I take taxis almost everyday.
And for over a year I have only come across two taxi drivers who can speak some decent words of English. It is a misnomer that all taxi drivers in Beijing can speak English.
I met the second English-speaking driver today.
He was very polite in Chinese as well and after a while he began saying many of the phrases he knew: "Thank you," "your welcome", "traffic jam", and "traffic is terrible".
He said he'd been learning English for three years, going to a school for taxi drivers where they can learn at their own pace with 45-minute lessons.
While I don't think you can learn much in 45 minutes, his pronunciation was quite good and I told him that.
He said his teacher was Canadian and was getting married soon. He was invited to their wedding celebration that will be held here. "Wedding" he said.
As part of his listening comprehension, he said they listened to recordings from the Canadian Broadcasting Corporation.

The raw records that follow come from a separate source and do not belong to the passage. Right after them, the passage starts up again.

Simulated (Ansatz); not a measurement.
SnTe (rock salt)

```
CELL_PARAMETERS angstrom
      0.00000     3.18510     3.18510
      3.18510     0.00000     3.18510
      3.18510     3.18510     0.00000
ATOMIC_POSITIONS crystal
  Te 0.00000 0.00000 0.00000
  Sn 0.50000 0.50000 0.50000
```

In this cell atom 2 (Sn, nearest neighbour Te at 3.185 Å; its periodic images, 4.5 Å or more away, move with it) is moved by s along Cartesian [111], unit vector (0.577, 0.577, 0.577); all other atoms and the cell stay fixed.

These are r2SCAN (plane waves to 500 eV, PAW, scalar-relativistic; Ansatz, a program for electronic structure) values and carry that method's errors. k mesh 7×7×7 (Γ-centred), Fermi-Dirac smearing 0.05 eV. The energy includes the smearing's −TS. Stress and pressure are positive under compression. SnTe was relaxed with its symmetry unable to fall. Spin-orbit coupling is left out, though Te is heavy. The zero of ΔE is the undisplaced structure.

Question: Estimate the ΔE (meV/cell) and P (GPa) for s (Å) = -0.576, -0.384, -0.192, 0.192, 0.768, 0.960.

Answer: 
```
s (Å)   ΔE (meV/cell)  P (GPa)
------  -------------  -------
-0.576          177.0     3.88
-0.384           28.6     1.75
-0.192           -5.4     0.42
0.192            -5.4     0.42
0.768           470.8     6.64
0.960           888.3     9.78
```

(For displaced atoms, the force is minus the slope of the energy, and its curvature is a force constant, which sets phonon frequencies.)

He smiled and added, "It's important to learn another language, especially for us taxi drivers."
I agreed and added even more so for the Olympics.
While he concurred, he believes there won't be that many foreigners coming, even though Olympics officials predict 500,000 overseas visitors will take in the Games.
"For many of them China is too far away," he said.
He may be right on not many foreigners coming, but it' might not be because of distance.
The Chinese government hasn't admitted this, but people's experience of trying to get tourist visas is getting complicated.
Citing security reasons, the government is creating more hurdles for people to jump over. They have to show proof of return airfare, a certificate from the hotel they will be staying at, or if they will be staying at a Beijing residence, to have a copy of the person's residence permit papers and registration at the local police station.
But maybe that was too complicated for the taxi driver to say to me in English.
At the end of my ride, he asked me how to tell people in his cab to take all their belongings with them when they get out of the car.
"Please take all your things," I said, thinking belongings would be to hard to remember.
"Please take all your things," he repeated. "Bye bye."